By Bernard Hickey
Finance Minister Bill English has warned an announcement today of plans for an extra 1,800 prison beds will reduce the room for the Government to consider tax cuts before next year's election.
English told reporters in Parliament the extra beds would cost NZ$1 billion to build and an extra NZ$1.5 billion to run over the next five or six years.
"It will have an impact because it is a very large spend and, two or three years years ago, we probably thought this could be avoidable," English said when asked if the extra spending would make it harder for the Government to unveil tax cuts and other spending before the next election.
"It's all part of this rachetting up of tougher sentences, tighter remand conditions, less bail and taking less risk with people who commit serious offenses," he added.
Asked if that meant there would be less room for tax cuts, he said: "I wouldn't want to judge that because it is a bit early, but certainly spending this kind of money on prison capacity is going to reduce other options."
Earlier Police and Corrections Minister Judith Collins announced the Government would increase prison capacity by 1,800 beds at a construction cost of NZ$1 billion.
Prisoner numbers were growing faster than expected because the proportion of offenders charged with serious crimes has risen, meaning more people are being remanded in custody and serving more of their sentences in prison, she said.
“We have to respond through new investment or we will create unacceptable safety risks for staff, prisoners and the public, and be less effective at rehabilitating prisoners," she said.
The Government had approved an increase in double bunking in the Northland Region Corrections Facility at Ngawha by 80 beds and had approved a new accommodation block to be built at Mt Eden Corrections Facility with an extra 245 beds.
Collins said the Government would consider a business case for a new 1,500 bed facility at the existing Waikeria Prison in the Waikato, which would include the delivery of rehabilitation programmes including Drug Treatment Units, reintegration programmes, education and training programmes and Special Treatment Units to help address violent and sexual offending.
English later told Parliament the Government had no choice but to build the extra beds.

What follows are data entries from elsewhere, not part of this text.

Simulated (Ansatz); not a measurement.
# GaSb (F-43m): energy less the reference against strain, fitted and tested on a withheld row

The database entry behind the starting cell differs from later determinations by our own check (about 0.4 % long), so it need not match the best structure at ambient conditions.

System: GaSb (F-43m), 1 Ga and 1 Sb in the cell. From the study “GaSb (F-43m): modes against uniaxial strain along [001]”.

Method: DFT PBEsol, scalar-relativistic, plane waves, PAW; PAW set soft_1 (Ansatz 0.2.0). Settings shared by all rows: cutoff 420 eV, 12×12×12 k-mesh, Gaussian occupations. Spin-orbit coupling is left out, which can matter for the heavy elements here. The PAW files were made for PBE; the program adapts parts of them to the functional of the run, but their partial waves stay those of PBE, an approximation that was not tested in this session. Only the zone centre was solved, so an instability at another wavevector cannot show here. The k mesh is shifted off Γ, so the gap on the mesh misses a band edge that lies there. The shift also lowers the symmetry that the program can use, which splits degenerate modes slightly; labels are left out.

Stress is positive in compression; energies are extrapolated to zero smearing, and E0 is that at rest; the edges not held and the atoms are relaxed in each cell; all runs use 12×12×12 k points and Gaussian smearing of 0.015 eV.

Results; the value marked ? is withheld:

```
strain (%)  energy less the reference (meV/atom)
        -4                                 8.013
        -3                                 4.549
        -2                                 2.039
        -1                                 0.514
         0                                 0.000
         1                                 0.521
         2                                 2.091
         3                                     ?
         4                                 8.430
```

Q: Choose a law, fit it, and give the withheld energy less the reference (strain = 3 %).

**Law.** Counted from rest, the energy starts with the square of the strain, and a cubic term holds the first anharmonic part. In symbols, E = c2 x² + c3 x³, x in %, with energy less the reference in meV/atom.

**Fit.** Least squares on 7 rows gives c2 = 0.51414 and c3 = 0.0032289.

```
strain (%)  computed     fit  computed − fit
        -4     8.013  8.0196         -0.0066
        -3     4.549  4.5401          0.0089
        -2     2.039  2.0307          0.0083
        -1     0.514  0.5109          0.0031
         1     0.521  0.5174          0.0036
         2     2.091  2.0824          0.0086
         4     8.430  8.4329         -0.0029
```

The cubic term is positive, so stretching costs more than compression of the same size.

"The courts are sentencing them every week and we've got to have somewhere to lock them up," he said. He was asked in Parliament about comments he made in 2011 about the Wiri prison being the last the new prison the Government would build. He admitted he had got that wrong.
"I do recall saying that and the statement about not building any more prisons turned out to be not correct," he said (in the video above).
English, Key say increased migration good for economy
Meanwhile, when asked about the effects of high net migration on demand for health, education, transport, housing and prison services, English and Key said they saw high migration as a sign of success and good for the economy.
English said he had a positive view about migration. Over the weekend the Green Party launched a migration policy aimed at keeping population growth at 1% per annum, which would imply a halving of net migration from current levels. See more here in our article yesterday.
"We think New Zealand benefits from having people bring both their financial capital and their skills to New Zealand, and we have gaps that need to be filled by migration," English said.
"We haven't got an explicit population policy, but we have a positive view about New Zealand that's open to migration and, as we know, over the decades that fluctuates," he said.
"Sometimes we have quite high levels, as we do at the moment, but the long run average is about a third, long run inflow of people is about a third of what it is at the moment. You would expect over time that is what it would go back to."
Key told his post-cabinet news conference on Monday that migrants were a useful addition to the economy, and needed by employers.
"You have a huge number of employers in areas, particularly tourism related, where there are huge peaks in demand around the summer season, where they’re screaming for workers. And you saw that with horticulture when they couldn't get workers, there were points when fruit was rotting on the vines because no one was there to pick it," Key said.
“So I think they are a useful additive to New Zealand," he said.
Challenged about Reserve Bank comments about high migration moderating wage growth, Key said: "We have had the third or fourth highest real wage growth in the past eight years of any OECD country, so wages are rising in real terms, and rising faster compared with other countries."
'Bigger jails a sign of failure'
Labour Leader Andrew Little described the announcement of extra prisons as a sign of failure, and that a Labour Government would prefer to spend on education and health than on tax cuts.
"I hope our economic development is not now going to be built around imprisoning more people," Little told reporters.
"In the end, prisons are a mark of failure of law enforcement. One of the reasons that sits behind our call for 1000 extra police is that, when you take police off the beat, as this govenrment has done, and you close down community police stations, you remove the deterrant factor that the police have by their presence in the community," he said.
"It's not a success for any country to claim, 'gee, we've got more prisoners, we need more prisons". That's actually a failure. A country managing its economy right, putting in place the right social support and social structures, including a properly and well-resourced police force, doesn't mean you have more prisoners, you have fewer of them - because people see the police presence, communities are safer and more secure," he said.
"If you look at a whole range of areas where there has been underfunding, we know that school operational funding has been frozen, police numbers have been frozen, we've got the health system now $1.7 billion down, failing to keep up with population needs, there are a whole heap of areas where, if you had the means and resources, you'd be filling those gaps before you do tax cuts. My preference is, let's do those things that are about supporting people, creating those foundations for strong communities, good families and job opportunities, before we do tax cuts."